Settlement has been reached for the development of a new Countdown supermarket, creating more than 100 jobs on the prime Bureta Park Motor Inn site in Tauranga.

It leaves the disgruntled operators of the hotel and bars with fewer than three months before they have to be off the site.

A spokesman for the supermarket chain said everything had been settled between Countdown, residents and city council.

The settlement was reached after Countdown owner Progressive Enterprises failed to win approval to build the $20 million supermarket and appealed to the Environment Court. Mediation hearings followed in May, at which the issues were negotiated and a consent order issued, which meant the appeal did not need to go to a full hearing of the court.


The spokesman said they were aiming to start construction as quickly as possible, hopefully in January, but they needed to prepare the site first.

The consent document was circulating around the parties to the appeal before it would go to the court for a final order.

Motor inn general manager Jill Priest said she was not happy about the November 27 lease termination date, even though they knew it would eventually happen. They received notice six months earlier, on May 27.

"The timing is not great. Christmas is the biggest time of the year for us."
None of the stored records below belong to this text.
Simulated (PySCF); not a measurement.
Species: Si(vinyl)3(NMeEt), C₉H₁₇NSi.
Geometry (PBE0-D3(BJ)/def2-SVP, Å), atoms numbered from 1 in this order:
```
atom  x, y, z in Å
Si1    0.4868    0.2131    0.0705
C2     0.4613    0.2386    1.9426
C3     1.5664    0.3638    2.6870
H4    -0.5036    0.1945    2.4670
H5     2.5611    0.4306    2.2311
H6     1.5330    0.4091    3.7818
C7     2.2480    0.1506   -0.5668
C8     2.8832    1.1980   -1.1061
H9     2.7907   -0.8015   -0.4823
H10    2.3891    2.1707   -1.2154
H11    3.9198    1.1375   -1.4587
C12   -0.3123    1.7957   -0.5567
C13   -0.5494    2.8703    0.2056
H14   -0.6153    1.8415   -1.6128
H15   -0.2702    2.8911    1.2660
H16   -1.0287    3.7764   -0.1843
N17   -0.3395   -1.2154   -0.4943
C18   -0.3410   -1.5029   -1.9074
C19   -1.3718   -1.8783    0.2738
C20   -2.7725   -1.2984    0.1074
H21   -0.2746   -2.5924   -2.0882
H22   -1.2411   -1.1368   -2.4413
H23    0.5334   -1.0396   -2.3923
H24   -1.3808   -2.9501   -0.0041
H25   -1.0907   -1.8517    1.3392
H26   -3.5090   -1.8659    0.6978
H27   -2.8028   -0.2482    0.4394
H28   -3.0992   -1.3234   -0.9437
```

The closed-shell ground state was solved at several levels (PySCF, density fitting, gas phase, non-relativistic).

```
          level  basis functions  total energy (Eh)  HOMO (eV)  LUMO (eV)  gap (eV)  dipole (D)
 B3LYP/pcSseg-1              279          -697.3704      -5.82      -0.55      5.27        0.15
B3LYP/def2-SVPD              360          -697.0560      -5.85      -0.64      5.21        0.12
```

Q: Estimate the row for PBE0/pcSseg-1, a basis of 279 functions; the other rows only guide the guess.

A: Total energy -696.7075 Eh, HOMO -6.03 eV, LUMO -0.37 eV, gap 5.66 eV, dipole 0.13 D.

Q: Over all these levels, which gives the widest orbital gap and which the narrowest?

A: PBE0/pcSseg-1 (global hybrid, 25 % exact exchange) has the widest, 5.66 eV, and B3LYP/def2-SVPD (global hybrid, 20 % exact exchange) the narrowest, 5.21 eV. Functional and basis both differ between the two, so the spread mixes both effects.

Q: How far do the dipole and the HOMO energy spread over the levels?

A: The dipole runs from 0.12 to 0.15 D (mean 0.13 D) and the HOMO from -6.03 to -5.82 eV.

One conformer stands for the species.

Although all bookings prior to May were on the basis that they could not be confirmed until six months before the event, a wedding couple gambled and lost that Bureta Park would still be operating by Christmas.

Her biggest problem had been people thinking the hotel had already closed. "People are walking in and asking when the auction would be."

The operator of the bars, Kevin Fraser, said Progressive had been playing Russian roulette with its termination notices.

He was dumbfounded when he received his termination notice in May because it anticipated that the mediation process would find in favour of Countdown. Three months had passed and a consent order had still not been issued by the Environment Court.

"When I was given my notice, I thought 'they are very confident'," he said. In the meantime, until the final order was issued, Mr Fraser was sticking to the position that his leaseholder rights were stronger than Progressive's ownership because the early termination of his lease had to be for the purpose of redeveloping the land.

He understood that Progressive wanted to secure consent and get started on the project as quickly as possible, so that the foundation works for the supermarket would be in place by next winter. This was because of the high groundwater levels in Bureta.

Mr Fraser was disappointed that the new shops fronting Bureta Rd would not include a bar and gaming lounge, because he would have had the first rights of refusal.

The Mill bottlestore will be a tenant in the shops on Bureta Rd.